Financially savvy people will always advise others to avoid running up debt on credit accounts – except, of course, for homes and cars.

But this appears to be changing as a growing number of property buyers in Joburg are using cash to buy property, thereby avoiding credit rate increases and struggles associated with bonds in tough economic conditions.

“The trend of paying cash has increased as banks become more restrictive in lending practices,” says Denoon Sampson of conveyancing attorneys Denoon Sampson Ndlovu.

“Also, there has been an increase in foreigners who generally purchase for cash only. Central Africans are drawn to Sandton and surrounds as they see it as the ‘New York of Africa’.

As with other parts of the country, this means of property purchasing is popular in the more affluent suburbs.

Buyers obtain cash through profits from business transactions, commissions and offshore resources, Sampson says, adding that the average property prices met in cash generally exceed R5 million.

Research released by Standard Bank at the end of May showed Gauteng had the most overall property transactions last year with 42% of total, says Lew Geffen, chairperson of Lew Geffen Sotheby’s International Realty.

The province also saw the highest number of cash transactions at 34%, followed by the Western Cape with 31%.

“According to Standard Bank, the benign South African economy is impinging on purchasing activity. In absolute terms, both mortgage and cash transactions are falling. Mortgages, however, are falling faster than cash transactions, reflecting the impact of adverse labour market conditions and the tightening of credit conditions. 

Fewer constraints apply to cash buyers,” Geffen says.

People from overseas are using cash to buy property in South Africa. File picture: Kacper Pempel/Reuters

“Cash buyers are usually in a better bargaining position and sellers may be more amenable to offering a discount when trying to expedite a transaction. This is also more likely when a property has been on the market for a long time. Cash buyers likely have more time to look for bargains, which may include distressed sales.”

The agency’s area specialist in Atholl, Illovo and Inanda, Justine Roux, says 60% of sales during the past year were cash, and predominantly took place in the upper ends of the markets.

She says most cash buyers were established professionals in the higher LSM, and couples who owned properties individually and then purchased jointly. High percentages of bond purchases in Joburg are seen predominantly in affluent areas such as Sandton and Lonehill, says Dina Soukop, CEO of Soukop Property Group.

However, she warns: “While it doesn’t make much difference to the seller whether it’s a cash or bond sale, it is important that it is a protected cash sale. There are cases where the cash purchaser doesn’t put down a deposit, and then when the lawyer asks for the payment, they can’t come up with the money.”

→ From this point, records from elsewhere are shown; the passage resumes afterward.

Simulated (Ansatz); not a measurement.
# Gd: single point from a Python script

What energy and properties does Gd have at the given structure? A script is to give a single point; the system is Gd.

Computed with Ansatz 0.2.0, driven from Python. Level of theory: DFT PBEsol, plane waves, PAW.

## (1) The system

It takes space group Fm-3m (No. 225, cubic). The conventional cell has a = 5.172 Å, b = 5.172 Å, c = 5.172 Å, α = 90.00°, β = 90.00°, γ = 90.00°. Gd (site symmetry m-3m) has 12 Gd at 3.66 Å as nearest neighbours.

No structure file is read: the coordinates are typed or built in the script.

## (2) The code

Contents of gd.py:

Sampson, who says while there is always “much excitement” when a cash offer-to-purchase is completed, the full purchase price is never paid on the same day a contract is signed.

“The seller is left with a blind faith expectation the purchaser will eventually pay the money before the property is lodged at the Deeds Office. Purchasers often manage to pay the deposit and then fail to meet the balance of the purchase price. The analogy is similar to the old world practice of handing over a post-dated cheque, which is then dishonoured.

“A seller will always have more certainty if the offer-to-purchase is subject to the granting of a mortgage loan. If a bond is granted they can rest assured the money is available and has been allocated.”

Sampson explains: “Many purchasers do not seem to understand the moment the seller accepts an offer, the purchaser is bound by all of the terms and conditions. “Of particular significance is if he cannot raise the balance of the purchase price, he will forfeit his deposit.

“We have noticed a strange practice among some purchasers believing after the deal is done, they still have opportunity to choose whether or not to proceed with the deal. For example, when one requests the balance of the purchase price, the typical retort is ‘Wait, I have not yet decided whether I want to commit to the deal’, or ‘I am still waiting for my valuer and consultants to tell me the price is right’.”

He says many purchasers will buy a property without having the purchase price readily available.

“Typically, if they are promised a large business deal or a large commission and before that money is actually paid over to them, they may have already purchased the property – and then the cash does not materialise. He advises purchasers not to submit offers without first having access to the money.